April 3, 2024
Editor Alan Pelaez Lopez and Poet Diego Báez will be at the Los Angeles Times Festival of Books on Sunday, April 21. Pelaez Lopez, editor of When Language Broke Open: An Anthology of Queer and Trans Black Writers of Latin American Descent, will speak on “Everything Latinidad: Challenging the Myth of the Monolith.” They will speak on the Latinidad Stage, 4:00 – 4:40 p.m. Báez will read from his latest collection, Yaguareté White, on the Poetry Stage, 2:20 – 2:40 p.m. All festival events take place on the University of Southern California campus.
The Los Angeles Times Festival of Books began in 1996 with a simple goal: to bring together the people who create books with the people who love to read them. The festival was an immediate success and has evolved to include live bands, poetry readings, film screenings and artists creating their work on-site. All outdoor events, including those with Pelaez Lopez and Báez, are free to attend. Indoor panels require a small fee for advance reservations. Discover all the 2024 Festival participants.
Congratulations to Alan and Diego!
About When Language Broke Open:
When Language Broke Open collects the creative offerings of forty-five queer and trans Black writers of Latin American descent who use poetry, prose, and visual art to illustrate Blackness as a geopolitical experience that is always changing. Telling stories of Black Latinidades, this anthology centers the multifaceted realities of the LGBTQ community.
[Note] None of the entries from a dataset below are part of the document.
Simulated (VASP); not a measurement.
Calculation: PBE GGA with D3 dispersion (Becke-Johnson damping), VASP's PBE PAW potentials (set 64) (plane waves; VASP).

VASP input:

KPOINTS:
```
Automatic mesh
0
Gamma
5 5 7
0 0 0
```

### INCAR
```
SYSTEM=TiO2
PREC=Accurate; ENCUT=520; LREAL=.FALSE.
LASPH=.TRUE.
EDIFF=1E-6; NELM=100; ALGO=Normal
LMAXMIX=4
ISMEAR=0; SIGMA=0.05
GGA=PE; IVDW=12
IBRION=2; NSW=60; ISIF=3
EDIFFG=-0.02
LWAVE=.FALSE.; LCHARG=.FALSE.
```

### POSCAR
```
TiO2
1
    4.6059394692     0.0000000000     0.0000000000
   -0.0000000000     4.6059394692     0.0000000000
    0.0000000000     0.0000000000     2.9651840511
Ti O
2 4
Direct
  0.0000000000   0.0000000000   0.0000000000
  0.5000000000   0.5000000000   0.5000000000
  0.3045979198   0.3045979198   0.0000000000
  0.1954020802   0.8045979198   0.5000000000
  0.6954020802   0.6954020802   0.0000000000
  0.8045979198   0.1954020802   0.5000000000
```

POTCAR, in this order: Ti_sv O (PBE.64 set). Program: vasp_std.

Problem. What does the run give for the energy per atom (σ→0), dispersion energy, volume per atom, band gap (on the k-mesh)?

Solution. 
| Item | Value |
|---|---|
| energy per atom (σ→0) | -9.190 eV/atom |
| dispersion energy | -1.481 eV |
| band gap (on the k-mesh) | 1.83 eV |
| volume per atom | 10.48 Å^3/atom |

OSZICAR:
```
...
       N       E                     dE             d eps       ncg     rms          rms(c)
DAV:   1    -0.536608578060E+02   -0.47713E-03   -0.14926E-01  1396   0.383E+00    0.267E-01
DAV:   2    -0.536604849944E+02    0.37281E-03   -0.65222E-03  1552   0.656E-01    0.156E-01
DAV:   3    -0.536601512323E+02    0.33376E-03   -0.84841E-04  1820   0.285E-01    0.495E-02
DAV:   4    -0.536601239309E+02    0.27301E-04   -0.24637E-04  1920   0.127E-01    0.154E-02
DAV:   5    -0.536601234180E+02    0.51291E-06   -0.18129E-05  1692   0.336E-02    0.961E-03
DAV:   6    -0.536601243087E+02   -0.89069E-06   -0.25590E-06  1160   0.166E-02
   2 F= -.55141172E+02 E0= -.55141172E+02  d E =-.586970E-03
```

By exploring themes of memory, care, and futurity, these contributions expand understandings of Blackness in Latin America, the Caribbean, and their U.S.-based diasporas.
About Yaguareté White:
In Diego Báez’s debut collection, Yaguareté White, English, Spanish, and Guaraní encounter each other through the elusive yet potent figure of the jaguar. The son of a Paraguayan father and a mother from Pennsylvania, Báez grew up in central Illinois as one of the only brown kids on the block—but that didn’t keep him from feeling like a gringo on family visits to Paraguay. Exploring this contradiction as it weaves through experiences of language, self, and place, Báez revels in showing up the absurdities of empire and chafes at the limits of patrimony, but he always reserves his most trenchant irony for the gaze he turns on himself.